In the larger narrative that emerges, Michael Brown, Shelby Steele, and the entire U.S. were affected by long-standing, post-civil-rights-era policies. Government involvement had an impact on how Americans perceived themselves, socially and as individuals capable of forging their own destinies — “recruit[ing] people into the welfare system . . . destroy[ing] their equity and creat[ing] a permanent black underclass.” This brings the Steeles to closer scrutiny of the social and spiritual disenfranchisement in the Michael Brown story.

A sympathetic interviewee goes beyond “blaming the victim” and muses, “If Michael Brown had a sense of his own significance and his own importance — and he valued his life — he wouldn’t take the chance of risking it. . . . What demons were inside him?” Here’s where the Steeles’ investigation shifts into a learned empathy that is unique in contemporary journalism. They expose ABC’s George Stephanopoulos for interviewing Darren Wilson under the presumption of going after the truth while his true goal was to lay a media trap, flipping the practice of blaming the victim.

“Ferguson was a microcosm of this country,” says a black female activist, but the Steeles discover irony in that pronouncement — the fact that Michael Brown (shown in his cap-and-gown school photo) was instantly inducted into the same bum-martyr fraternity that idolizes Trayvon Martin, Freddie Gray, Sandra Bland, George Floyd, ad infinitum. (The cultural pressure of this narrative causes even Shelby Steele to opine prematurely on George Floyd; his comments for the doc no doubt came before the release of the extenuating arrest video).

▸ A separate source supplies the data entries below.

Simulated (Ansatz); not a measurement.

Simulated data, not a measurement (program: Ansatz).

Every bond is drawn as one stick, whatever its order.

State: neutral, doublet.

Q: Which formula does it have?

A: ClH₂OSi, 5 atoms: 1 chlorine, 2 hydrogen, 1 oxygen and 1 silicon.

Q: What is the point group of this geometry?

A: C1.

Fact is, there is a Michael Brown mythology, as indicated by that Jackie Brown–style title graphic. Perhaps unwittingly, the Steele duo evokes the 1744 English nursery rhyme “Who Killed Cock Robin?” This folkloric ditty, about heroism and shifting political power (honoring either the Robin Hood legend or the end of Sir Robert Walpole’s government), derived from the complex human awareness passed down through the ages as a children’s rhyme.

Although the Steeles don’t delve into the folklore of black rebellion wherein successive generations act upon the previous generation’s experience of racism, the Steeles seem keenly aware of the folkloric delusions that attach to historical accounts. Shelby Steele calls it “poetic truth, a distortion of the actual truth.”

Based on the ethics of Shelby Steele’s bootstrap black conservatism, What Killed Michael Brown? is a rare doc that opposes the media’s current trend of fabricating race and “justice.” Shelby Steele rightly suspects that term and so redefines it: “There’s already a framework of meaning in place. You don’t think so much as step into that meaning.” The new, rejiggered excuses and expectations of racialized justice are what killed Michael Brown.

Editor’s Note: This article has been updated to reflect that the filmmakers are father and son.